Capone and his men were raking in vast amounts of money, and were largely immune to prosecution because of witness intimidation and the bribing of city officials, he also paid off numerous police officers to avoid the arrest of his men. By the end of his reign, Capone had successfully expanded the Chicago Outfit throughout metro Chicago. One of the prime areas of interest was in Canada, the main source of alcohol which the Outfit was smuggling into the States; this illicit alcohol was then distributed to all the brothels of Chicago. During Prohibition, this was one of the greatest sources of income for the Outfit; the boss controlled the heads of various divisions of the Outfit through a system of subordinates placed throughout the various levels of the organization. Anyone who betrayed the honor of the organization was killed. Unable to convict Capone of any meaningful criminal activity, Treasury agents had him arrested for tax evasion and he was sentenced to 11 years in prison in 1931.

From Nitti to Accardo[edit]


Capone's hand-picked successor Frank Nitti nominally assumed power. In truth, power was seized by Nitti's underboss Paul Ricca, who was acknowledged as "boss" by the leaders of the growing National Crime Syndicate. Ricca ruled the Outfit, either in name or in fact, for the next 40 years.
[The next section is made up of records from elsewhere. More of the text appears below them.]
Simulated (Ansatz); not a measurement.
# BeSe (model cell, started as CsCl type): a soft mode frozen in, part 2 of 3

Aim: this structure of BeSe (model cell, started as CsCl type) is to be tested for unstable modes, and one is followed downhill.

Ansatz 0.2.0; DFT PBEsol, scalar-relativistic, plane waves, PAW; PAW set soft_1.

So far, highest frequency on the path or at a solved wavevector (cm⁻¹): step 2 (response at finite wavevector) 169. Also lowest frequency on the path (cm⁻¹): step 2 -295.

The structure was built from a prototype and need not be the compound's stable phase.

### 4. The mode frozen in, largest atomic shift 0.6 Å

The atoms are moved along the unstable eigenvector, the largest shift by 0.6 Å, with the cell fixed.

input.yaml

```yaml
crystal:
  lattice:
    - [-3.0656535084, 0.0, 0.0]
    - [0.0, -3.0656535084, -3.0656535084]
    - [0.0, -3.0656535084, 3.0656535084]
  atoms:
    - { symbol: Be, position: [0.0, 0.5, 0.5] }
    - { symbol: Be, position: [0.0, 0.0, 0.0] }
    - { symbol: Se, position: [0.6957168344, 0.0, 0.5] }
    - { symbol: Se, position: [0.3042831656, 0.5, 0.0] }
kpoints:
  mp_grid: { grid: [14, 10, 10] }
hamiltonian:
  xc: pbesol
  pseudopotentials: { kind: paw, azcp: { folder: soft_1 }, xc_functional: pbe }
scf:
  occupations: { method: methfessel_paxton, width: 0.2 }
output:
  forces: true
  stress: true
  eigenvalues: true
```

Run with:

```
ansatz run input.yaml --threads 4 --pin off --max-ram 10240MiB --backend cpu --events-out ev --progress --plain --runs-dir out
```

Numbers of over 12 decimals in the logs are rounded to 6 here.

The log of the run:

Over the next decade, The Outfit moved into labor racketeering, gambling, and loan sharking. Geographically, this was the period when Outfit muscle extended to Milwaukee and Madison, Wisconsin, Kansas City, and especially to Hollywood and other California cities, where The Outfit's extortion of labor unions gave it leverage over the motion picture industry.

In the early 1940s, a handful of top Outfit leaders went to prison because they were found to be extorting Hollywood by controlling the unions that compose Hollywood's movie industry, and manipulating and misusing the Teamsters Central States Pension fund.[10] In 1943, the Outfit was caught red-handed shaking down the Hollywood movie industry. Ricca wanted Nitti to take the fall. However, Nitti had found that he was claustrophobic, years earlier while in jail for 18 months (for tax evasion), and he decided to end his life rather than face more imprisonment for extorting Hollywood. Ricca then became the boss in name as well as in fact, with enforcement chief Tony Accardo as underboss—the start of a partnership that lasted for almost 30 years. Around this time, the Outfit began bringing in members of the Forty-Two Gang, a notoriously violent youth gang. Among them were Sam "Momo" Giancana, Sam "Mad Sam" DeStefano, Felix "Milwaukee Phil" Alderisio, and Fiore "Fifi" Buccieri.

Ricca was sent to prison later in 1943 for his part in The Outfit plot to control Hollywood, he was sentenced to 10 years in prison, along with a number of other mobsters. Through the "magic" of political connections, the whole group of Outfit mobsters was released after three years, largely due to the efforts of Outfit "fixer" Murray "The Camel" Humphreys. Ricca could not associate with mobsters as a condition of his parole. Accardo nominally took power as boss, but actually shared power with Ricca, who continued behind the scenes as a senior consultant—one of the few instances of shared power in organized crime.

Accardo joined Ricca in semi-retirement in 1957 due to some "heat" that he was getting from the IRS. From then on, Ricca and Accardo allowed several others to nominally serve as boss, such as Giancana, Alderisio, Joey Aiuppa, William "Willie Potatoes" Daddano, and Jackie "the Lackey" Cerone. Most of the front bosses originated from the Forty-Two Gang. However, no major business transactions took place without Ricca and Accardo's knowledge and approval, and certainly no "hits." By staying behind the scenes, Ricca and Accardo lasted far longer than Capone. Ricca died in 1972, leaving Accardo as the sole power behind the scenes.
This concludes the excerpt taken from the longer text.